Bruno Taut - a house in  Istanbul


Shared Cultural Heritage Project
Baukulturelle Vermittlung - Claudia Haas-Prandolini


"Shared Cultural Heritage" Project about the exile period of the architect and town planner Bruno Taut 


Baukulturelle Vermittlung - Claudia Haas-Prandolini

This project shows how Bruno Taut established himself as a democratic master builder of the “Neues Bauen” movement in Berlin, Germany. Taut developed an architecture from his political perspective that placed people at the centre. Thus, Taut not only carried his democratic sentiment in his heart, but was also able to implement his position in an ingenious way as a town planner and architect.
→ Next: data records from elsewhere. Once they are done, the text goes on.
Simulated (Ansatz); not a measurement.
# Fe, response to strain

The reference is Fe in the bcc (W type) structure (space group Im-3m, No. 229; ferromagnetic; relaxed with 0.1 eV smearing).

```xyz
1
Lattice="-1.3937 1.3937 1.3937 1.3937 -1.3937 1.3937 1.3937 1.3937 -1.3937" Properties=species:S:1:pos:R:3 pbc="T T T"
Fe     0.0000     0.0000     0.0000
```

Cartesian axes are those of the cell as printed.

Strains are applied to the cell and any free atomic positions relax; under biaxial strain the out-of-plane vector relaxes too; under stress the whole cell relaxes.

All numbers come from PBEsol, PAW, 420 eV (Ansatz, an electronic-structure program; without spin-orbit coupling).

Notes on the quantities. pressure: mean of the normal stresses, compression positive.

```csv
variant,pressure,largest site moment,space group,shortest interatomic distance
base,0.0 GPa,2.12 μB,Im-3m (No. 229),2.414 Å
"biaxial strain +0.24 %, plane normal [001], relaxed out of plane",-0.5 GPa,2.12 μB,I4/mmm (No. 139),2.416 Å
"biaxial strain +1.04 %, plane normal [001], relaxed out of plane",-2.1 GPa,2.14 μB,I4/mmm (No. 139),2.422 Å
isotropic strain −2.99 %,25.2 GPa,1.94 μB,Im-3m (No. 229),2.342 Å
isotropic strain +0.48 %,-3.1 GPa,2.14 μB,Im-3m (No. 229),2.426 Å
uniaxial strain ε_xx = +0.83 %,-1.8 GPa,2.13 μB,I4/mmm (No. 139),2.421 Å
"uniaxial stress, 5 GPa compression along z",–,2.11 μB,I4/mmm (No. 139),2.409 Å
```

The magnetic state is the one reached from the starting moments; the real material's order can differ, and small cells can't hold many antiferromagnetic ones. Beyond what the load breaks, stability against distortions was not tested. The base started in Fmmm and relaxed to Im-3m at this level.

As an exile, Bruno Taut demonstrated his ability to appreciate the architectural and cultural assets of both exile countries as an empathetic guest in Japan and Turkey. This becomes clear in his acknowledgement to the imperial Katsura Villa in Kyoto, Japan, as well as his great enthusiasm for the Turkish mosques, above all the Sultan Suleyman Mosque in Istanbul, built by the master builder Sinan.

The "Shared Cultural Heritage" project pays tribute to Bruno Taut's political, humane and cosmopolitan creative period. Taut's self-designed house on the Bosporus in Istanbul stands at the end of a comprehensive and remarkable artistic preoccupation with architecture; it has the potential to become a cultural monument.

Invitation to participate in a "Shared Cultural Heritage" project

Experts, contemporary witnesses, institutions, universities and their students from the fields of architecture (history), town planning, fine arts, art history and history of exiles are invited. A Turkish-Japanese-German cooperation for the transnational interdisciplinary project is desired!



Claudia Haas - Baukulturelle Vermittlung
Hamburg - Deutschland 

E-Mail: [email protected]


During National Socialism in Germany, the successful architect and town planner Bruno Taut was to be arrested as a representative of the Neues Bauen movement (responsible for large housing estates in Berlin-Britz, -Wedding and -Pankow, which are UNESCO World Heritage sites since 2008). The National Socialists, who had come to power in the meantime, had denounced Taut as a "cultural Bolshevist" and revoked his professorship at the Technical University Berlin and his membership of the Academy of Arts in Berlin, Germany. 

 The escape into exile 


The means of Bruno Taut’s escape to Japan in 1933 came from an invitation from the Japanese architect Isaburo Ueno and the Japanese International Architectural Association, where Taut stayed for three and a half years. There Bruno Taut published important writings on Japanese architecture, as well as on the tradition of Japan. Taut earned his living as a designer of art objects and household utensils. Taut got little opportunity to build in Japan. The Kyu Hyuga Bettei - Atami Hyuga Villa, whose basement consisted of three rooms was designed by Taut. Each room was given names of German as well as Austrian composers: Beethoven, Mozart and Bach. This villa is the only architecture by Taut to be found in Japan. The basement is can be visited as a museum in Atami-Shizuoka Japan from 2022. 

Bruno Taut’s exile in Turkey - 1936


 With his family, Taut went into exile in Turkey from 1936 to 1938. In the Turkish Republic, Taut was given the possibility to practice his profession. Turkey of the nineteen twenties under President Mustafa Kemal Atatürk was in a process of great reforms. These conditions can be called a lucky coincidence for German, Austrian, mostly Jewish academics, as well as for artists of the so-called "degenerate" art.  At the Academy of Fine Arts in Istanbul, Bruno Taut was charged with building up the architecture department. In Ankara he headed the building department of the Ministry of Education. The architect quickly succeeded in making his mark in Turkey. In just two years, he completed 24 building projects and thus contributed to Atatürk's educational reform by constructing important buildings. Taut also completed his "Architecture Doctrine" in Turkey and published it in Turkish in 1938 ("Mimari Bilgisi"). 

The Special Moment

Bruno Taut's special moment, the personal decision to design and build his own home in Istanbul Ortaköy himself, is extraordinary. Taut even described the house as his "ark". Does this step now signify a kind of assimilation? Did Taut - unlike many exiles - want to stay in Turkey with his family? The house itself is reminiscent of Taut's stay in Japan; it is therefore called the "Red Pagoda" or, in Turkey, the "Chinese House". It stands at the end of Taut's comprehensive and remarkable artistic engagement with architecture.